Carrying the Load: Enabling the CWS Auto-flexing Feature.
A Bit of Background
Though CWS architecture is the subject of a future article, it's worth mentioning up front that the primary on-grid components of CWS are the agent server (AS) and the web server instances themselves. The agent server is a pure Project Caroline (pC) artifact, while the web servers are GFv3 web tier code wrapped by a pC aware launcher. While there can be upwards of thirty-two web server instances there is but one agent server. The agent server acts as a control surface through which deployers can manage lifecycle of both the servers and their applications. Beyond this, the agent server also acts as a data collection point for statistics related to how well the individual servers are performing. To do so, the AS, maintains back channel communications with each web server.
The Knobs We Use to Automatically Flex
We all tend to be prisoners of our past experiences and CWS, particularly in the case of auto-flexing, is no exception. Having co-authored the flexing code for the Sun Grid's ComputeServer Project, at least initially, it didn't seem completely insane to adopt a similar strategy and utilize the principles underlying the work of A. K. Erlang to both provide the basis for monitoring information as well as the foundation for self directed auto flexing. The algorithm employed requires that we understand two important characteristics of the system. We need to be able to obtain the number of requests for service that are made against the system and we need to be able to characterize the rate at which these requests are completed. Ideally, we'd like impose a requirement on the Caroline API to provide the raw measurements at the hardware switch on a per virtual service basis, but alas, our currently supported hardware affords us no such monitoring notion. This leaves us to the remaining option which is to instrument the web servers themselves and periodically gather up the numbers for publication.

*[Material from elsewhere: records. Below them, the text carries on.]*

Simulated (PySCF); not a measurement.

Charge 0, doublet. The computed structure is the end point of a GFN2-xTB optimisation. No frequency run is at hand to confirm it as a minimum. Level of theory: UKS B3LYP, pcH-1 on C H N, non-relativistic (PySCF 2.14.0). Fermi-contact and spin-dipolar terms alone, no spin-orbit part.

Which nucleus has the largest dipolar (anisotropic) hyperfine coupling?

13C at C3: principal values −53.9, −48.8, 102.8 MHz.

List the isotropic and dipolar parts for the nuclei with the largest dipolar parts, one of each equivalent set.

Fortunately, GFv3 incorporates Grizzly as its connector technology. The Grizzly API makes available a number of interesting statistics for our use. Currently, we need to fabricate numbers from what it provides. To count the received requests, when we take a snapshot of the numbers, we tally all the processed requested (both successful and failed) and the current depth of the queue which yields the total number requests made upon a given server for the time period in question. Determining the average amount of time taken to process a given request is a bit more complicated. As Grizzly is multi-threaded, but only returns the cumulative amount of time spent processing threads, it is necessary for us to query the server periodically to determine the average number of threads in use during the polling period. When the AS requests to statistics from an individual server, the number returned reflects this average. As this is a somewhat imprecise number, one notable difficultly here is that it is possible to exceed real time, that is that number_of_requests_processed * average_processing_time really shouldn't exceed the polling interval, although in practice this can be seen on occasion.
Given that the demand level for service is rather unpredictable, at least from the CWS vantage point, the AS employs some simple, perhaps ill conceived, modifications of Erlang. Rather than accumulate load averages over an indefinite time period, at the moment, the AS maintains a cache of the ten most recent samples. These samples have been taken with a regular periodicity, currently once every ten seconds, and the results are then averaged. Currently, the algorithm doest not weight the most recent sample over its predecessors, although it might in future. A further modification is that we do not wait to flex until the algorithm predicts that requests for service are spending time enqueued, rather we flex when the Erlang intensity level reaches .90 (as opposed to 1.0). Observationally, testing seems to indicate that while the servers do ultimately respond to load, there is a tendency to lag actual demand (most likely due to the unweighted nature of the sample cache) and thus to some extent, throttle it. For spikes in usage this seems somewhat less than desirable, but on the other hand, the system does seem to respond without much tendency to hunt while under constant load.
But Wait, There's More
In the case of a two tiered application constructed as a servlet tied to a pC Database resource, CWS auto-flexing may very well provide all the dynamic allocation necessary to meet user demand. But undoubtedly, there are other more complex architectures which might employ multiple horizontally scaled components. In these instances, CWS directed auto-flexing might not be as appropriate as the actually performance bottlenecks might reside elsewhere. In these cases, what can be done?
We believe that the answer lies in coupling the numbers that CWS produces with those of other components making up the service. Our postulate is that CWS will be called upon to provide the visibility necessary such that an outside policy engine could make well reasoned decisions about where and when to allocate more resources. To that end, CWS provides both an API for specifying the running number of servers to deploy as well as an interface for grabbing the numbers that it employs to make decisions around auto-flexing. For complex services, a dedicated policy engine, fully aware of the application's architecture, can make use of this data to dynamically provision not only the web tier, but other aspects of the application. We expect as more pC components become available to test this assertion in future.
Conclusions
One of the more important parts of the pC value proposition is trying to eliminate the need for human interaction in regard to the day to day running of service deployments. pC's API has allowed for the creation of a web tier that is capable of managing resources in response to actual demand. While still in its infancy, CWS's ability to automatically respond to load hints at interesting new ways to enhance efficiency and independence of action for software as a service solutions.